It was entertaining. Plus, I’d always wondered about this subject. What do I really think about it, anyway? Can I justify my gut-leaning with some solid facts? Tell me more! After all, “Enquiring Minds Want to Know!”
The topic of my fascination was hypnosis. I was watching a masterful practitioner, who was simultaneously a man of logic and reason, as he lectured on the history and science behind hypnosis. Moreover, throughout the lecture he demonstrated his craft convincingly on the young intellectuals in his TED audience. Okay, you’ve got my attention!
Yet the more I partook of the info-tainment, the more I knew that I just needed to shut it off. It didn’t really matter what I thought about it. I know the voice of my Beloved and He was calling me higher. I was exposing myself to, even greedily drinking in, something that was perhaps not so great: unwise at best; possibly threaded with evil. And it was mostly just to satisfy my own lust for more knowledge. (Well, that, and my grab at a few precious minutes of entertaining downtime at the end of the day!)

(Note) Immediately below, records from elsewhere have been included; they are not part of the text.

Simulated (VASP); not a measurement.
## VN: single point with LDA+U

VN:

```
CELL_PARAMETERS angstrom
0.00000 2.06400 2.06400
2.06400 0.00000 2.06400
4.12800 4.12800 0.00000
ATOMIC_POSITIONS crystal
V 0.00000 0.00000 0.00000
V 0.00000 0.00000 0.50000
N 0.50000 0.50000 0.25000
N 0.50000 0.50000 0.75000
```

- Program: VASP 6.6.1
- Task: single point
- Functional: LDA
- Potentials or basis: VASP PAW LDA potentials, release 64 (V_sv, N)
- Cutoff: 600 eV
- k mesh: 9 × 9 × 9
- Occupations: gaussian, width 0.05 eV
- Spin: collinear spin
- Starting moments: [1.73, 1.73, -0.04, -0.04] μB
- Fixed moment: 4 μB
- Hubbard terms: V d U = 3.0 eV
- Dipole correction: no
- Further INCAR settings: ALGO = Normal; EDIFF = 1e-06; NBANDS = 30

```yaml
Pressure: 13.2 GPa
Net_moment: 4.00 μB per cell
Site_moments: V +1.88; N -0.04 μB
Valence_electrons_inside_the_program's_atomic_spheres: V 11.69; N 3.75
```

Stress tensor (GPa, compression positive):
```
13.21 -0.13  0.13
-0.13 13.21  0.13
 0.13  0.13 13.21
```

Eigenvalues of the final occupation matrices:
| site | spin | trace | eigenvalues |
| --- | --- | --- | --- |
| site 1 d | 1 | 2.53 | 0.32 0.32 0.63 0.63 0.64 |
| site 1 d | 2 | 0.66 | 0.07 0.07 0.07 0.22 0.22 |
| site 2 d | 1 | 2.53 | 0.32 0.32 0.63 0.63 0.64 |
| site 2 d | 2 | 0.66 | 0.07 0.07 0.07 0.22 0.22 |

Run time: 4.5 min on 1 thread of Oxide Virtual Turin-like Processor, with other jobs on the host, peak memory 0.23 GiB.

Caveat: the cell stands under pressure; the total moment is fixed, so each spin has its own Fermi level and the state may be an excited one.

Irritated at the intrusion on “my time” I continued to watch for a few more mesmerizing minutes. But the beckoning also continued. Turn it off, Sarah. You don’t need to know. Reluctantly, but in obedience, I switched off my phone and sank back into the bath water.
What is it, Lord? Was He trying to spare me from a subtle deception, or was it just about some higher plan for that window of my time? Not sure. The Gentle Whisper inside wasn’t giving out additional detail; just a simple direction for the moment.
Even though I had complied externally, my mind continued to fight. But I like knowing. I want to know! I whined. And besides, I REALLY didn’t want to be the superstitious old curmudgeon who’s afraid of anything she doesn’t understand. My pride smarted at the thought that perhaps I was nothing more than an ignorant creature of a bygone age, which “modern science” would show to be foolishly afraid. Oh, please, can’t I log back on and find out just a few more facts?
As my will wrestled against His, I finally arrived at a moment of clarity. This was nothing less than the ancient struggle in the Garden. How had I missed it?! I wanted to eat from the Tree of the Knowledge of Good and Evil more than I wanted the sweet, simple fruit of the Tree of Life. And my motivation? I was eating of that tree so I could thereby be wise. Oh my… That choice certainly didn’t turn out well in Eden! Thank you, Father, for sparing me yet another spin on the painful merry-go-round of my foolish curiosity and pride.
Following my epiphany, I now embraced the direction I seemed to have been given, seeing it as a valuable safeguard instead of an annoying constraint. I surrendered to the beckoning to just be with Him for a while, trying my hand at eating from the Tree of Life. Truth be told, I’m not very good at it. But He knows that and assures me that He’s a good teacher.
So I don’t profess to know anything profound or new about the curious practice of hypnosis from my little adventure in the tub. He didn’t magically answer all my top questions. But even though my craving was not satisfied, my longing was. For my real desire, my truest longing wasn’t about information, anyway. It was about refreshment from a wearying day. And in the long run, a few minutes of being quiet before my King is far more refreshing than another interesting TED talk.
“Come to me all you who are weary and heavy-laden and I will give you rest.”
Oh it’s like you read my thoughts! This came at just the right moment as always. The Lord knows what we need if we will just listen and follow. I love the contrast God showed you between Godly knowledge and the foolish knowledge. Now that is refreshing.
I love to read your words. I always learn something from them
Thank you for discerning the true nature of desiring to be wise on our own terms, versus receiving humbly from the Lord what we really want and need–Him.
Very enlightening and thoughtful, Sarah.